Semiconductor manufacturer wants infringing products banned. GLOBALFOUNDRIES vs. TSMC

Semiconductor manufacturer wants infringing products banned. GLOBALFOUNDRIES vs. TSMC

A patent is a set of exclusive rights granted to the inventor of an invention.  To gain patent protection for an invention in the United States and inventor must file a patent application with the United States Patent and Trademark Office.  To be granted protection, a patent application must demonstrate that the invention is new, useful and not obvious.  A patent grants its owner the exclusive right to make, use, sell, and import the invention within the United States.  If someone other than the patent owner attempts to exercise one of these exclusive rights that can be considered patent infringement.  A patent owner can file a lawsuit to stop patent infringement with an injunction and get damages for patent infringement which has occurred.
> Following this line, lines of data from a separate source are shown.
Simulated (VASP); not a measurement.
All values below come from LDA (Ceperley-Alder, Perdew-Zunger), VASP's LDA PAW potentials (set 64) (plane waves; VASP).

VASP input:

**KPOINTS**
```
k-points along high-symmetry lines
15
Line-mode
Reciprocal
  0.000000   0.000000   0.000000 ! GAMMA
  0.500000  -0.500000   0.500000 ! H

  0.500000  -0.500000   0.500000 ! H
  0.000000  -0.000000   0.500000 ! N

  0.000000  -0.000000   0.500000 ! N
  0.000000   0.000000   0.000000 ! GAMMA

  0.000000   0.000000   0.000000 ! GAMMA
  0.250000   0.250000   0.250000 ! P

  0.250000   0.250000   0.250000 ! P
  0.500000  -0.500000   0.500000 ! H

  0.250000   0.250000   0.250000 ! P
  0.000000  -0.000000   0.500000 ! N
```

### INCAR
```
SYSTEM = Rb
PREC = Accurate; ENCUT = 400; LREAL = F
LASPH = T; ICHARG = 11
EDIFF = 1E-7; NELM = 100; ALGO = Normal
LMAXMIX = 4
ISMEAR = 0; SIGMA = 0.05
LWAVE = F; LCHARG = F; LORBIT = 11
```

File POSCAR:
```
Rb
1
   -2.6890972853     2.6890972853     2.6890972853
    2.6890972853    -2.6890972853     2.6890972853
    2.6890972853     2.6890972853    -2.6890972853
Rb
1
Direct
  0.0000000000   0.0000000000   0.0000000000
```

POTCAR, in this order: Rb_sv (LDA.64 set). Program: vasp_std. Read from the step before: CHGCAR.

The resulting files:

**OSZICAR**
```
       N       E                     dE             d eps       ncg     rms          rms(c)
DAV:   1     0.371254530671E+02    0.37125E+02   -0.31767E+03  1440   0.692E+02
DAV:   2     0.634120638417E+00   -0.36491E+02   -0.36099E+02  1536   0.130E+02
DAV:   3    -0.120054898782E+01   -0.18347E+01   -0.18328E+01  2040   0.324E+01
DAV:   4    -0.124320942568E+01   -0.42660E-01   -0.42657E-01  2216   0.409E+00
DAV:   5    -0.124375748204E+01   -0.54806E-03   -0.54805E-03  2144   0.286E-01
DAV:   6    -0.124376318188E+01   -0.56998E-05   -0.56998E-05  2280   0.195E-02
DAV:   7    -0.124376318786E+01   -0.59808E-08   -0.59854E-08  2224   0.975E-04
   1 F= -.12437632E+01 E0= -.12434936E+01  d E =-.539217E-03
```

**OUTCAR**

A patent is granted by a government and is only enforceable within the territory of that government.  With the rise of global trade frequently patented components are manufactured in one country and imported into another country.  United States Federal Courts respect the sovereign power of other nations and will not entertain a case which involves a foreign defendant with no connection the the court hearing the case.  This concept is known as personal jurisdiction.  If a plaintiff brings a lawsuit in a court that does not have personal jurisdiction over a defendant, the defendant can request the court dismiss the case.

Patent infringement cases that involve infringement by importation often require the plaintiff to name both the foreign manufacturer that is making the infringing devices and the domestic customers of that manufacturer.  Otherwise the plaintiff risks having the case dismissed completely.

GLOBALFOUNDRIES U.S. INC. v. TSMC LTD., 6:19-cv-00491 (W.D.TX 2019) illustrates a case where both the foreign manufacturer of a product and domestic customers of a product are named in a patent infringement case.  The plaintiff in this case is a manufacturer of semiconductors.  The plaintiff originated in 2009 and then acquired the semiconductor manufacturing assets of IBM in 2015 along with over 16,000 patents related to semiconductor manufacturing.  Several of the plaintiff’s patents relate to methods of making Fin Field Effect Transistors

The defendant TSMC is a manufacturer of semiconductors that operates outside the United States.  Broadcom and Arista are customers of TSMC that operate within the United States.  The products sold by Broadcom and Arista feature Fin Field Effect Transistor components manufactured by TSMC.

The plaintiff filed a complaint for patent infringement against the defendants in August 2019.  The complaint alleges that the defendants sold or imported in the United States semiconductor devices, integrated circuits, and
products containing the same that infringe, or were manufactured using processes that infringe, the patents owned by the plaintiff.  The plaintiff requests an injunction against the defendants preventing them from selling or importing infringing products in the United States and monetary damages which could add up to millions of dollars. The defendant has responded in a press release saying that the allegations made by the plaintiff are baseless, but has not responded in court yet.